Moderate Islamist party Ennahda has become the largest in Tunisia’s parliament after several MPs of the secular Nidaa Tounes party resigned.
Seventeen Nidaa Tounes MPs vacated their seats last week in a row over the role of President Caid Essebsi’s son in the party, and 11 more MPs followed suit on Monday. The new resignations left the party with 58 seats out of a 217-member congress. Ennahda retains 69 seats.
Ennahda’s new majority will not immediately cause any drastic changes to the current government, which is a coalition that includes the Islamist party and Nidaa Tounes.
President Essebsi’s centre-left Nidaa Tounes party has been been riven by months of infighting, with the party’s former general secretary Mohsen Marzouk accusing Hefedh Caid Essebsi, the president’s son, of attempting a power grab.
After Hafedh was appointed as the legal representative and the new general secretary of the party’s central committee, critics feared a hereditary power transfer and a return to the days of former dictator Zine El Abidine Ben Ali. The party has been split for months between support for Marzouk, a founding member, and the president’s son. Marzouk resigned in late December, and has said he will form a new Tunisian political party.
During a conference in Sousse on Sunday, Nidaa Tounes extended a warm welcome to the leader of the rival Ennahda party, Rachid Ghannoushi. The conference came just days after a major reshuffle saw top cabinet posts like interior and foreign minister reassigned.
During the conference, Ghannoushi’s seven-minute speech was interrupted by applause from the delegates on 17 separate occasions.
In his speech, Ghannoushi praised Essebsi, giving his support to the leader’s “politics of concord”.
“I am happy to see a strong, united Nidaa Tounes, and I am sure that President Caid Essebsi is also happy to see a strong, united Ennahda,” he added.
Nidaa Tounes was founded in 2012 in response to the Ennahda party taking power in the post-revolution parliament. The centre-left party is a secular alliance made up of leftists, nationalists and former members of Ben Ali’s government. It gained a majority in parliament in 2014, when Essebsi became president.
Tunisia’s democratic transition following the 2011 Arab uprisings has largely been a success story, with the country adopting a progressive constitution in January 2014.

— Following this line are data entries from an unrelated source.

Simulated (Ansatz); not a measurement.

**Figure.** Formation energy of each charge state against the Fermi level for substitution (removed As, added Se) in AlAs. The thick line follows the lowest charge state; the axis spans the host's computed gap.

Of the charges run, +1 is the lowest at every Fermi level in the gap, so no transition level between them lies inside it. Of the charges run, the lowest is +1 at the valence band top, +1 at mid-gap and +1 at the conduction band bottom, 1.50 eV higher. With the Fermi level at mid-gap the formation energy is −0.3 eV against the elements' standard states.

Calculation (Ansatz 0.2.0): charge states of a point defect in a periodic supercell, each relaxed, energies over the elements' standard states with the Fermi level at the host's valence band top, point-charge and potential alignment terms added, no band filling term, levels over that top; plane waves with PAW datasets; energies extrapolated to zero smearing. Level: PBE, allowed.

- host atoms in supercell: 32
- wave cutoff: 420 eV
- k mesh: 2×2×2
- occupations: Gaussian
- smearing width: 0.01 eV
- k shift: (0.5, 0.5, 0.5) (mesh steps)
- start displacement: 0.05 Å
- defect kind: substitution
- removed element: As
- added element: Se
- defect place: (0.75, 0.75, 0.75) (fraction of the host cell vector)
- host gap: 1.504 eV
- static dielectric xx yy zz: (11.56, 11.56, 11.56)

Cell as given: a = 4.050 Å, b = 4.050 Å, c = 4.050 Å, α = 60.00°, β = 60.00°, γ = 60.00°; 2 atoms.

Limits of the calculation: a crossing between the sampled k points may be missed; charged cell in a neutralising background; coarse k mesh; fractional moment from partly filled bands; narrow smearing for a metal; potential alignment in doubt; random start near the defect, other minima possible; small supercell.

However, Tunisia has also faced sporadic attacks by hardline militants, including a bloody attack on the resort town of Sousse that killed 38 people, 30 of them British tourists. Thousands of young Tunisians have joined militant groups including Islamic State to fight in Syria and Libya.
The country has also struggled to revive the economy and provide work opportunities – particularly for its young people, who ignited the 2011 revolution that toppled Ben Ali largely based on economic disenfranchisement.